The mock documentary by English filmmaker Gabriel Range took the FIPRESCI Prize, which is meted out by a five-member jury representing the International Federation of Film Critics. One of them is Toronto critic Norman Wilner. None of the five is an American.
Jury president Klaus Eder, a critic from Germany, announced that the film won "for the audacity with which it distorts reality to reveal a larger truth." Eder also revealed that the film, which played in the filmfest as D.O.A.P., also "irritated" all the jury members, but they admired it anyway and chose it unanimously.
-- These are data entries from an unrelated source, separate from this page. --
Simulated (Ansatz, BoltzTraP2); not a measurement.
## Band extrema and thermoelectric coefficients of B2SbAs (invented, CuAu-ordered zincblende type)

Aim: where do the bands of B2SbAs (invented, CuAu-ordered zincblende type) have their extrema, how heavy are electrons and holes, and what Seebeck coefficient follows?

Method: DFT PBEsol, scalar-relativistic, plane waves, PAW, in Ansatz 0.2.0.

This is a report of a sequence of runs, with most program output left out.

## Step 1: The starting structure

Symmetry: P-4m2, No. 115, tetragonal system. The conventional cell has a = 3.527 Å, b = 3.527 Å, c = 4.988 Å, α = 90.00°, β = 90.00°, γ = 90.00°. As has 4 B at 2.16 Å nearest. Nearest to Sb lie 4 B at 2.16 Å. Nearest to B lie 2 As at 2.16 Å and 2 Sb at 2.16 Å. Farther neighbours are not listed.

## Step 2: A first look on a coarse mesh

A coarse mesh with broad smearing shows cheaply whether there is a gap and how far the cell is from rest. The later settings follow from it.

Range's film has inspired a storm of protest in the U.S., including denunciations of the Toronto filmfest for choosing it for the Visions program. Angry Americans have written to the Toronto Sun denouncing all of Canada.
None of the protesters has seen the film: It made its world premiere in the Toronto festival. The film stages the 2007 assassination of Bush, using specials effects to manipulate real-life historical footage.
The FIPRESCI Prize overshadowed other awards, which veered to the low-key, the lovable and the local.
Even the People's Choice Award, which audiences determine by in-theatre voting cards, went to a small and surprising film called Bella, which seemed to create barely a buzz at the time it screened. Bella is the work of Mexican-born, U.S.-based Alejandro Gomez Monteverde, who tells a charming story of two strangers who meet and spend the day together in New York City.
Monteverde was charming in person, too, telling how his wife woke up in the middle of the night dreaming that Bella had won a prize. When he awoke this morning, he found out that was true and flew back to Toronto.
There were two honourable mentions in the People's Choice Award: French filmmaker Patrice Leconte's Mon Meilleur Ami (My Best Friend) and American documentarians Barbara Kopple and Cecilia Peck's Dixie Chicks: Shut Up And Sing.
The Diesel Discovery Award, which includes a $10,000 cash prize, went to Norwegian Joachim Trier's Reprise.
The first Swarovski Cultural Innovation Award, also with $10,000 cash, went to Turkish director Ozer Kiziltan's Takva: A Man's Fear Of God, with honourable mention to Peter Brosens and Jessica Woodworth's Khadak, a European co-production set in Mongolia.
Among the Canadian awards, there were surprises. Sarah Polley's highly acclaimed feature directorial debut, Away From Her, was shut out even though it was eligible for two major awards. Instead, Jennifer Baichwal's documentary Manufactured Landscapes won the Toronto-CITY Award for Best Canadian Feature Film, which includes a $30,000 cash prize.
Baichwal said her award was "completely unexpected" and quipped that: "I was supposed to be at my street festival setting up a bouncing castle."
Reg Harkema's Monkey Warfare took honourable mention -- and no extra cash. That inspired Harkema to joke, as a shout-out to Bruce McDonald for his infamous aside at an earlier awards: "I guess I'm not going to buy that huge big chunk of hash I was dreaming about."
The CITY-TV Award for Best Canadian First Feature Film went to Noel Mitrani for his popular Montreal film On The Trail Of Igor Rizzi (Sur La Trace D'Igor Rizzi). That award arrives with a $15,000 cash prize.
The Short Cuts Canada Award went to Maxime Giroux's Les Jours. It comes with a $10,000 cash prize.
The 31st edition of the Toronto festival ended last night with the world premiere of Michael Apted's Amazing Grace, a film about the British abolitionist movement.